Integrated Subsurface Energy Systems and Secure CO₂ Sequestration: From Characterization to Monitoring

Dear Colleagues,

The urgent need for anthropogenic carbon dioxide (CO₂) management has made geological sequestration a cornerstone of the global energy transition. Primary considerations in subsurface sequestration are the storability of the geological formation, the definition of the area of review, and comprehensive post-injection site care to address risks associated with CO₂ leakage and fault reactivation. Crucially, not all high-porosity formations are suitable for permanent storage, as many lack the requisite storage environment to foster effective physical and geochemical trapping mechanisms.

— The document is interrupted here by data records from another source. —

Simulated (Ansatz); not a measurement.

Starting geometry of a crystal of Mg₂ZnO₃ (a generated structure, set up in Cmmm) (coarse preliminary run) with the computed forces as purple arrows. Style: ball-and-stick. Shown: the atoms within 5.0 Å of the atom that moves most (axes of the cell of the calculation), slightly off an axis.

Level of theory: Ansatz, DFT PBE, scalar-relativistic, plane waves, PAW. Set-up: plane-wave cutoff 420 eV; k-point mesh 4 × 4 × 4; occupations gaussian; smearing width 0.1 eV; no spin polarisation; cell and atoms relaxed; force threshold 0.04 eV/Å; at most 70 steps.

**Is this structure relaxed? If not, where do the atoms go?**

Secure, long-term storage relies on a combination of trapping mechanisms—structural/stratigraphic, residual, solubility, and mineral trapping—all driven by complex fluid–fluid and fluid–solid interactions in porous media. These include dissolution, physical adsorption, homogeneous reactions in the aqueous phase, and heterogeneous reactions at the fluid-rock interface. The dissolved CO₂ promotes density-driven natural convection and hydrodynamic instabilities, while the free-phase CO₂ plume can migrate over large distances depending on reservoir boundary conditions. These dynamics underscore potential risks, such as leakage through wells or thief zones and fault reactivation due to pressure changes, highlighting the necessity of robust characterization and monitoring.

This Special Issue seeks to highlight recent advances in science and engineering that integrate CO₂ sequestration with energy systems, spanning from pre-injection site characterization to long-term monitoring and real-field validation. We invite original research and review articles that address the multi-scale challenges of secure carbon storage.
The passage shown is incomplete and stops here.